Age bans focus on consumers rather than reforming the platforms themselves. If policymakers genuinely believe that social media is an addictive and harmful influence on childhood, then more should be done than simply banning users until they are deemed to be old enough. If millions of adults struggle to regulate their own use, the problem cannot simply be one of childhood immaturity. It is a product-design problem. 

Supporters of a ban would be right to say that children have reduced capacity to resist addictive features and therefore deserve additional protection. It is now common knowledge that tech companies target children in order to create users that remain on their platforms for longer.  However, if we acknowledge that this technology is genuinely addictive, then an age ban merely pushes off problems that really affect everyone. Comparisons to cigarettes and alcohol are not perfect analogies (nicotine is probably more addictive than scrolling, although there are alarming similarities), but not many people would argue against health warnings for drinking, or about widespread education about the ill-effects of smoking. Similar health warnings could be provided on digital platforms, or schools could teach about how addictive starting that TikTok account can be.

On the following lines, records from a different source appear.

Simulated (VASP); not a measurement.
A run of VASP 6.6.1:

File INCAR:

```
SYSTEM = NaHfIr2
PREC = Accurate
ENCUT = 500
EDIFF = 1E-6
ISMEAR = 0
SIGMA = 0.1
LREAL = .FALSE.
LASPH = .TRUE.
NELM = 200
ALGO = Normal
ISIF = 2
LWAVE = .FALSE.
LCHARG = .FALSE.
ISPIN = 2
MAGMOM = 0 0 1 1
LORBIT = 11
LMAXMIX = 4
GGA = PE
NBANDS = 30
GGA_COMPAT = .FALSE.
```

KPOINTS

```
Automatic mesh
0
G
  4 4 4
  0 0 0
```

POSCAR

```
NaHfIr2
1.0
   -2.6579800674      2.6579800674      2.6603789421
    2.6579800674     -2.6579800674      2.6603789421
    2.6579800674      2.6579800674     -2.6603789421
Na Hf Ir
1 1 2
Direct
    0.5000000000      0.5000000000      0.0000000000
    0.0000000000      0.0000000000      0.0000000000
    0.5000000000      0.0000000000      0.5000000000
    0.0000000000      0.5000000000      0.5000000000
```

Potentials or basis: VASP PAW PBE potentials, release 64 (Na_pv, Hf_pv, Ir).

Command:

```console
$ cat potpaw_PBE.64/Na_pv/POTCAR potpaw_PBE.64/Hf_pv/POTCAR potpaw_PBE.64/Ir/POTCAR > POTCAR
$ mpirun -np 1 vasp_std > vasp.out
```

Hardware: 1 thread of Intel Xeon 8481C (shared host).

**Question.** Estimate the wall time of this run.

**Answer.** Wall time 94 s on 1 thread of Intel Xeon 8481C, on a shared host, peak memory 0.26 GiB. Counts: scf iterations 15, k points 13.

Importantly, although banning under-16s seems to land a blow to social media companies by impacting their user-base, Britain is proposing handing them more power and responsibility to handle the identity documents necessary to verify age. Do we want a world where messaging an old school friend requires a scan of a passport, or facial recognition? Do we want all our identity documents handled by Meta, TikTok and the like, with all the vulnerabilities and invasion of privacy that entails? Yet, this discussion entirely leaves the problem of social media’s addictive features completely untouched.

As a start, policymakers should legislate to remove addictive features like the infinite scroll, push notifications, autoplay, and usage streaks. Government-funded research should be conducted into how we can make social media less harmful to users. Good ideas already abound. For those concerned about what social media ‘echo chambers’ are doing to democracy, there is the suggestion of introducing misinformation warning labels, or introducing ‘opposing views’ into users’ social media for the sake of media balance. 

In general, policymakers should focus on regulating addictive design features rather than regulating users. Age bans miss the point, and could just delay the inevitable reckoning that every adult with a smartphone knows as well as the members of ‘Digital Minimalism’. Much like parents who ban their children from eating sweet treats, age bans could simply increase the psychological salience of social media as a ‘forbidden fruit’. A generation of children without any prior knowledge of how to keep themselves safe online could prove especially vulnerable to scammers, or find themselves just as addicted at the age of 16, rather than a year earlier. 

Children will not be spared the realities of social media forever. They will eventually learn what the rest of us already have: this is not a phase to grow out of. It is a system we all now have to live with.